Kodak IN-1 Mercury Intensifier
Potassium bromide - 3/4 oz. avdp. - 22.5 g - 7/8 oz. avdp.
Mercuric chloride - 3/4 oz. avdp. - 22.5 g - 7/8 oz. avdp.
Water to make 32 U.S. fl. oz. - 1L - 40 Imp. fl. oz.
[Native measurements listed first. Accuracy to within 250mg, 25ml, 1/8 oz.]
Bleach the negative in this solution until it is a creamy white color and then wash it thoroughly. After this treatment, the negative should be blackened or "redeveloped" in a 10 percent solution of sodium sulfite, or in a developing solution such as D-72 diluted one to two, or in a 10 percent ammonia solution--one part concentrated ammonia to nine parts of water. These solutions give progressively greater density in the order given.
Many photographic intensifiers depend on the use of mercury, but experience has proved that mercury-intensified images are not as stable as images produced by chromium intensification.

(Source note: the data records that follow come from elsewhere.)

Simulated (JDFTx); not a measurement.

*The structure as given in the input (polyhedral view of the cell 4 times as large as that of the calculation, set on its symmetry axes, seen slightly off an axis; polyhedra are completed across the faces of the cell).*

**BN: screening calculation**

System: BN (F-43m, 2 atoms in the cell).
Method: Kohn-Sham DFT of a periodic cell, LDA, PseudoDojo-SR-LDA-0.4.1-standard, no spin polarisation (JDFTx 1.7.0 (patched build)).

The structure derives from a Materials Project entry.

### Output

When the silver image is placed in a solution of mercuric chloride, a reaction with the silver takes place and a mixture of mercurous chloride and silver chloride is formed. The bleached image, which appears white, can then be treated in various ways. If it is redeveloped, for instance, both the silver chloride and mercurous chloride will be reduced to the metals--silver and mercury. So, in addition to the silver with which you started, there is now added to every part of silver a proportionate part of mercury. Instead of using a developer, you may blacken the image with ammonia to form a black mercury ammonium chloride which gives a high degree of intensification.
Skull and crossbones! Mercuric Chloride or mercury bichloride (also commonly known as corrosive sublimate) is a very poisonous salt and should, therefore, be handled with the utmost care.
Use of some sort of fume hood or ventilation system is also recommended.